In our continuing series on tapping thought leaders about the “Future of Audio” today we talk with the President and CEO of the Consumer Technology Association Gary Shapiro and later on to put a rap on this edition we talk with Steve Goldstein.
Every year many of us make the pilgrimage to CES in Las Vegas to see the future and Gary and his team provide a tremendous backdrop to the world around us and how we can best adjust for the ride.
BK: As an observer of the intersection of media and tech how should radio be focused on its digital future?
GS: I grew up listening to radio! My mother would listen to radio talk show programs whenever she had the chance, and she always told me “If I learn one thing for each hour of listening it’s worth it.” Radio doesn’t just entertain; it also helps quench people’s thirst for knowledge.
Radio stations need to support a variety of listening mediums-such as voice assistants and smart speakers. Like retailers, radio stations need to go omnichannel. Streaming on the internet is understood, but support for social media and podcasts are critical to maintain an audience and keep them tuned in.
BK: What are the key leadership challenges for the next five years for those in the audio business and specifically for those in the radio business?
GS: Audio businesses have experienced growth in recent months driven by innovations in streaming services and wireless audio.
According to Consumer Technology Association’s twice yearly, U.S. Consumer Technology Sales and Forecasts report, future growth will come from skyrocketing popularity of streaming services and wireless earbuds among other 5G connectivity and artificial intelligence (AI)-enabled devices driving innovation for the U.S. consumer tech industry.

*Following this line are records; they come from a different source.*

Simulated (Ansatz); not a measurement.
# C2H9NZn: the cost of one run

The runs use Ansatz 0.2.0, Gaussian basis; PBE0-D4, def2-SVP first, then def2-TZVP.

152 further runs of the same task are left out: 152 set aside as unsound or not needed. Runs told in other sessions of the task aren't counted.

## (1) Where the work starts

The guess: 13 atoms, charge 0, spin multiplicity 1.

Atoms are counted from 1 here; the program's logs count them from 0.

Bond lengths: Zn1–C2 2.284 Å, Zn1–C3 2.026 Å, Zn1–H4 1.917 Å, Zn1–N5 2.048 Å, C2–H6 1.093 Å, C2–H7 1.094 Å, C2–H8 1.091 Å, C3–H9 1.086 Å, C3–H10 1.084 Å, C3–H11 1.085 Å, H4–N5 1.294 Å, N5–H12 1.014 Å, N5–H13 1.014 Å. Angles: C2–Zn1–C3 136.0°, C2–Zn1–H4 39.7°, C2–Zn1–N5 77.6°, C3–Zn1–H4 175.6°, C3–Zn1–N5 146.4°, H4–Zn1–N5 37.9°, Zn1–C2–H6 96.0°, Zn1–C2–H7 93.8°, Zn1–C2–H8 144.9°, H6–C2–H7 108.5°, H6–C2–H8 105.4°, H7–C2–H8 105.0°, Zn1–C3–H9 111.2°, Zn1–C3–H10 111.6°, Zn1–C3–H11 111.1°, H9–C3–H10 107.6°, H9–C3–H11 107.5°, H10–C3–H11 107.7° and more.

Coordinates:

Bright spots in audio include on-demand music services including Apple Music, Pandora and Spotify which will total 9 billion in revenue-with room to grow as consumers adopt smart speakers and wireless earbuds.
Speaking of smart speakers and voice that’s a nice transition to a conversation with Steve Goldstein, the Founder of Amplifi Media about the Future of Audio.
BK: What is Radio’s opportunity in the future when it comes to voice and its growth and evolution?
SG: Radio needs to master voice. Over 20% of searches are voice-based. That’s over 250 billion searches.
Most occur on mobile devices where radio has low penetration. So that’s worth thinking about. As Voice moves into the car, radio is not just 50 local stations, but a word or phrase away from 900,000 podcasts, giant streaming serves like Spotify and Amazon Music, 100,000 radio stations-in short any type of audio one can imagine.
It’s tricky. It’s not linear. Radio needs to get in front of a shift in how people interact with devices.